Using Local Node

This guide outlines steps to create a standalone local node to test CLV compatibility with Ethereum. Follow this guide and you will have a CLV node running in your local environment, which can be connected to the default Polkadot JS GUI.

1. Install build tools & libraries

CLV is the easiest to be set up on Unix-based operating systems like macOS or Linux. Here is the instruction on installing Rust's toolchains. If you have already done this, please go to the Step 3.

macOS

Open the Terminal application and execute the following commands:

# Install Homebrew if necessary https://brew.sh/
/bin/bash -c "$(curl -fsSL https://raw.githubusercontent.com/Homebrew/install/master/install.sh)"
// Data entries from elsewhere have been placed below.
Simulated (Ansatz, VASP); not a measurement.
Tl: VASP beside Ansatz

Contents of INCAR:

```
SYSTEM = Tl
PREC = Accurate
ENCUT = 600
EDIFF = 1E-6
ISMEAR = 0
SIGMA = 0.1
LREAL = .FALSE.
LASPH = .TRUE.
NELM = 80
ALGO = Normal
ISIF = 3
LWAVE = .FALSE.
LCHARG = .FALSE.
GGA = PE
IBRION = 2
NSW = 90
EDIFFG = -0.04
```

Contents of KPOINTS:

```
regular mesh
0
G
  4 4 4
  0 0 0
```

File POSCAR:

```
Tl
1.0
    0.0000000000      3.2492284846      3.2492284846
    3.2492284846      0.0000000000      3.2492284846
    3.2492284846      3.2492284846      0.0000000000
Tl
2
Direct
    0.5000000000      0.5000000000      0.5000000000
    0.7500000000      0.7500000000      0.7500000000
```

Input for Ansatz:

# Make sure Homebrew is up-to-date, install openssl and cmake
brew update
brew install openssl cmake

Ubuntu/Debian

Use a terminal shell to execute the following commands:

sudo apt update
# May prompt for location information
sudo apt install -y cmake pkg-config libssl-dev git build-essential clang libclang-dev curl

Arch Linux

Run these commands from a terminal:

pacman -Syu --needed --noconfirm cmake gcc openssl-1.0 pkgconf git clang
export OPENSSL_LIB_DIR="/usr/lib/openssl-1.0"
export OPENSSL_INCLUDE_DIR="/usr/include/openssl-1.0"

2. Install Rust toolchain

This guide uses rustup to help manage the Rust toolchain. First, install and configure rustup:

# Install
curl https://sh.rustup.rs -sSf | sh
# Configure
source ~/.cargo/env

3. Compile the node

Let's start by cloning the master branch of the CLV repo that you can find here: https://github.com/clover-network/clover

git clone git@github.com:clover-network/clover.git
cd clover

Once you have followed all of the steps above, it's time to build the standalone node by running:

cargo build --release --features clover-testnet

The initial build will take a while, depending on your hardware. It may take 30 minutes for the build process to complete.

4. Run the Node

Then you will want to run the node in dev mode using the following command:

./target/release/clover --dev --rpc-cors=all  --unsafe-rpc-external  --unsafe-ws-external --validator --tmp -lruntime=debug

You should see an output that looks like the following, showing that blocks are being produced:

The local standalone CLV node provides two RPC endpoints:

  • HTTP: http://127.0.0.1:9933

  • WS: ws://127.0.0.1:9944

Connecting Polkadot JS Apps to a Local CLV Node

The locally-running CLV node is a Substrate-based node, so we can interact with it using standard Substrate tools. Let’s start by connecting it with CLV JS Apps. Visit https://apps.clover.finance/#/explorer and you will see Polkadot JS Apps and are automatically connected to the Polkadot MainNet.

Click on the top left corner to open the menu and configure the networks, then navigate down to open the Development sub-menu. Select the "Local Node" option which points Polkadot JS Apps to ws://127.0.0.1:9944. Next, click on the Switch button and the site should be successfully connected to your standalone CLV node.

With Polkadot JS Apps connected, you will see the standalone CLV node producing blocks.